Creating Sparklines for Blog Post with R and Plumber

Aug 19, 2018 | 10 min read

One of my favorite R libraries is plumber, it has the abibilty to quickly turn any of my R code into an a REST API allowing for anyone to use my function functions or access my data in a restful manor. I wanted to explore some use cases in the digital analytics relm for creating my own API. One thing I have always been interested in was when a blog or new site would show a trendline or spark line of the number of readers or pageviews of an article. It is nice to see an organization being a transparent with some of the data they are collecting and surfacing it back to the users. As a consumer of content, it helps me understand the popularity of that peices and can help me protize where I should start reading. Another great example of when data is returned to the user is a site showing how many times a specfic lines has been highlighted or tweeted.

Being open with your site data puts you a bit of risk of exposing some of your company startegey but as a consumer of alot of articles, I wish I knew more about blog post to know how releivent they are and how popular they are so I can determine the value of the content. If you are writing good content, you should not be afraid of what giving up some of your data will do.

So in the this blog post I will be demostrating how to connent to the Google Analytics API using googleAnalyticsR written by Mark Edmondson. Then how to use the plumber library for Jeff Allen to explose some of the data from Google Analytics for each article on your website. I will be showing three examples of how to write the R functions that returns a JSON, a htmtwidget you can plug in to your code, or a images containing a visualization all with a REST API.

In order for you to programaticly access the data from Google Analytics, you need to set up a service account and create your own project in Google Developer Console. I could write a whole blog post on just setting up the authenication, but Mark Edmondson has done several great write ups on that. Here he will explain how to get a .json file from the Google Cloud Console (GCC) that will be used for the crediants. Make sure to add the email that is generated from the GCC as a user to your Google Analytics property.

The most important things is to make sure the authentication is working before you start up the API. You can test that by using googleAuthR::gar_auth_service() to read the credintial file and setting the scope. After that run a function to retrieve some data from the Google Analytics API, if your authication worked you will get some data, if not you will get a fairly descripe error message of what went wrong. Some common errors I ran into is setting up the scope correctly, that particular service account didn’t have access to my GA instance, or I didn’t give the GCC project the correct access to the APIs. Now we can move on to set up our API.

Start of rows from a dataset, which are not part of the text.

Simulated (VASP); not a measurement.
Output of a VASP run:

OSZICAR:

First we are going to start by loading in the libraries and reading in the token that you downloaded from the GCC.

library(googleAnalyticsR) #reading data from Google Analytics
library(googleAuthR) #authicating Google apps with service account
library(sparkline) #returning sparkline htmlwidget
library(lubridate) #work with dates easier
library(dplyr) #manipulate data easier
library(ggplot2) #static graphs

#authicating conection to API 
gar_auth_service("google-analytics-sparkline-fbe6d3a4f4c5.json",  
                 scope = c("https://www.googleapis.com/auth/analytics", 
                           "https://www.googleapis.com/auth/analytics.readonly")) #only giving this token the ability to read data

After loading in the libraries and setting up the authication, I wrote some helper functions that makes it easier to call the Google Analytics API and aggeragate / shape the data to make it easier for a sparklines to consume. Make sure to get your view id for the specific view you want data from.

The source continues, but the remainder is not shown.